When you consider just these three tendencies, you begin to appreciate how easy it is to be a terrible boss. At the same time, you glimpse one of the keys to leading well. A hallmark of good bosses — and I define those as bosses who get stellar performance from their teams while displaying great humanity — is that they are highly cognizant of these dangers. They realize their followers watch, analyze, and react to just about everything they say and do. And they devote real energy to reading expressions, noting behaviors, and making constant adjustments to help their people think independently and express themselves without reservation.
IDEO Chairman and founder David Kelley, a boss I have studied, worked with, and watched for years, strikes me as someone who is very aware of the effect of his presence. Although no one would accuse him of being pushy or arrogant, he realizes that because he is the boss — and even beyond that, a renowned design thinker and industry leader — too much of the attention in a room threatens to come his way. His mere presence can stifle his people's contributions.
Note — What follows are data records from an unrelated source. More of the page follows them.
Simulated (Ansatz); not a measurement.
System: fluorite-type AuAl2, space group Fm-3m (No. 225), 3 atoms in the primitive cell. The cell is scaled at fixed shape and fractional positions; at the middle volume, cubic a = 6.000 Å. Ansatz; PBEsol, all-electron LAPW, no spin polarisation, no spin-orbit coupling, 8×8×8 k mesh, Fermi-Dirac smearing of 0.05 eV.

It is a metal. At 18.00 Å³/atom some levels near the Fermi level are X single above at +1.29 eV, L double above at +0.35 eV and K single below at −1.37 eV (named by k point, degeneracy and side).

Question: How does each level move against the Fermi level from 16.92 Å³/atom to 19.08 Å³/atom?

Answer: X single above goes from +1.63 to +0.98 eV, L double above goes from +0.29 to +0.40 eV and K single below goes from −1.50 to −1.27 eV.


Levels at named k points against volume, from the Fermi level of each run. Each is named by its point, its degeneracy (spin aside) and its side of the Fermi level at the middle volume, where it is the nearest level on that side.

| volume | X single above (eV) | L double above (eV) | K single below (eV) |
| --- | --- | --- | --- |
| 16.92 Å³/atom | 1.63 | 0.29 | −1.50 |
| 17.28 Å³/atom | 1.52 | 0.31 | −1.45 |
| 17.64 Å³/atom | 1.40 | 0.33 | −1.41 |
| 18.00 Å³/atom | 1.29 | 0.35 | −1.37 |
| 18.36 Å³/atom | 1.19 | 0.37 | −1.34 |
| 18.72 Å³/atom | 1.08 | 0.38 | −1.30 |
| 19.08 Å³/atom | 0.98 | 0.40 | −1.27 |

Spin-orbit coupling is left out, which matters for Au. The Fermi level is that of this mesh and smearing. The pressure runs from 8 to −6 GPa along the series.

I have seen David do a very clever thing to counter this. In meetings he takes part in, whether they are brainstorming sessions, client meetings, or a work-related gatherings of any kind, he'll start at the front of the room, as expected. But once he's covered the preliminaries — introducing people, setting the tone and goals — he pulls in others to talk and lead, and moves to the side of the room. He jumps back in if the ideas stop flowing, or if some uncomfortable moment needs to be covered, perhaps by telling a little story or joke, but if he's confident the meeting is going well, he drifts to the back of the room and remains silent. Usually, well before the meeting is over, he is able to slip out without saying good-bye.
Of course, David Kelley doesn't leave because he has some higher priority — he does so because he wants the meeting to be as productive as possible. His brilliance is that he is so intensely in tune with the context he has set, and how his words, actions, and little facial expressions affect the room. He keeps making adjustments with the goal of getting the group interacting so well that his presence becomes an unnecessary distraction.
It's a simple example, but a telling one. I would argue that, in general, the best bosses are people who realize that they are prone to suffering blind spots about themselves, their colleagues, and problems in the organization — and who work doggedly to overcome them.
I wonder, what are your thoughts? What have you seen bosses do to counter these potent forces and focus on how their moods and moves might affect their people's performance and well-being? What are the signs of a boss in tune with reality — or alternatively, a boss still living in a fool's paradise?